Wednesday, February 22, 2012

How Did This Happen?


Last week, I received a catalog from a jewelry making supply company. I’ve ordered items from this company six or seven times during the last twenty years. Although I haven’t ordered anything from it in at least two years, I find a sale catalog from the company in the mailbox three or four times a year.

So I wasn’t surprised to get the catalog. What surprised me was that it was addressed to me at my new location. No, there wasn’t a yellow sticker from the USPS attached to it with my forwarding address. And anyway, I don’t think the post office forwards catalogs.

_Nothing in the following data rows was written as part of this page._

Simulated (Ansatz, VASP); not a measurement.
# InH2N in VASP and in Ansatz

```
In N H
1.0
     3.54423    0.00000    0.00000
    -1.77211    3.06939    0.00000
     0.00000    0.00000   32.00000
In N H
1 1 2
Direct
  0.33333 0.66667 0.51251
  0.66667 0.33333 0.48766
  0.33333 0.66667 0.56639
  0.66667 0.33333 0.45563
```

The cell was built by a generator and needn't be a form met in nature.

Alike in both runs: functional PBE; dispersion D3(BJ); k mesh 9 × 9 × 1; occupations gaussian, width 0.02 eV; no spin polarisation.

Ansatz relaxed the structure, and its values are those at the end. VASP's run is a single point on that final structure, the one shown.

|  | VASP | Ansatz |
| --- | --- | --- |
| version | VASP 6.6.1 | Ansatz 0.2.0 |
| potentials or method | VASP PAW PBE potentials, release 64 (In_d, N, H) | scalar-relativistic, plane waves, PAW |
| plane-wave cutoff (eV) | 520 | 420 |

My current address was printed on the back of the catalog? I haven’t notified the company regarding my change of address, and I don’t plan to do so unless I order something from it online.

So now I’m wondering: How did that company get my new address? And who or what else has it?

Tuesday, February 14, 2012

My Date Did NOT Set My Best Friend on Fire


One February, way back when we were teens, my best friend, Kate, talked me into yet another blind date. The guy she liked lived ten miles away. He didn’t have a car, but his friend did. We met the guys at a nearby restaurant where we sat and talked for a couple hours.

Well, Kate and “Donnie” talked for a couple hours.

As for me, I wished that I had stayed home and read a good book. My date, I’ll call him “Joe,” was not someone my parents would have approved of. I won’t go into details, but I did notice that he had a lot of gray in his hair. I suspected that he had probably graduated from high school shortly after the end of World War II. Fortunately, Joe dozed off about twenty minutes after we were introduced.

Hey, I wasn’t that boring.

Thirty-plus years later, I wrote an anecdote about that bizarre double date and entered it in a Worst Date contest sponsored by a newspaper that no longer exists. Of course, being a writer, I, um, embellished the story a bit.

On Valentine’s Day, the newspaper published an article written by one of its reporters. The article included several worst date anecdotes submitted by readers (with no last names mentioned). Mine was the lead in. I knew it couldn’t miss. It began with, “My date set my best friend on fire.”

My entry related how Donnie had lit a cigarette and tossed the match into the ashtray. The hot match scored a direct hit on the cellophane cigarette wrapper, which burst into flames. I wrote that my dozing date woke up, assessed the situation, and started huffing and puffing. Thanks to Joe’s lung capacity, the mini torch went airborne and landed on Kate’s fuzzy black sweater.

Well, that was my story then, but I’m no longer sticking to it.

The reality: My date did not set my best friend on fire. I confess that I combined the blind date story with another “incident” that happened when Kate and I were at the restaurant a few months earlier. Yes, the ashtray fire really happened the way I wrote it, but Donnie and Joe were nowhere in sight.

Today, when friends read the tear sheet of that article, I tell them the truth: “Actually,” I say, “I’m the one who set Kate on fire.” But not to worry, Kate wasn’t hurt. Her sweater was only slightly singed, and the Pepsi stains came out in the wash.

Monday, February 06, 2012

Cinderella, Snow White, and the Elves (Yes, Elves)

Way back when I worked full time, a coworker told me about a research paper she had written for a college class. I don’t remember the name of the class—something to do with child psychology, most likely. Her subject was fairy tales.


I’ll call my coworker “Susan,” although that wasn’t her real name. Susan interviewed several women while researching her project. She asked each woman what her favorite fairy tale was when she was five years old.

According to Susan, whatever your favorite childhood fairy tale was, that’s how you thought your life was going to turn out. In other words, if your favorite fairy tale was Cinderella or Snow White, your five-year-old self figured you’d grow up, meet a handsome prince, and live happily ever after.

Right.

Unlike my friends in kindergarten, I wasn’t impressed by Cinderella or Snow White. I liked the story about the elves and the shoemaker. I thought it was really neat that the elves helped out the tired shoemaker and his wife by making shoes while the couple got a decent night’s sleep.

I guess my preference meant that, when I grew up, I thought I would find someone to do my chores for me. Chores like cooking and cleaning for example.

As it turned out, that did happen. Sort of. Other Half retired many years before I did. So, while I worked full time, he did most of the housework.

But no longer. Now that I’m retired from full-time work, Other Half figures that he’s retired from doing just about anything around the house.

So I do it all now. And I’ve accepted that. But I’m also beginning to suspect that the shoemaker took advantage of the elves.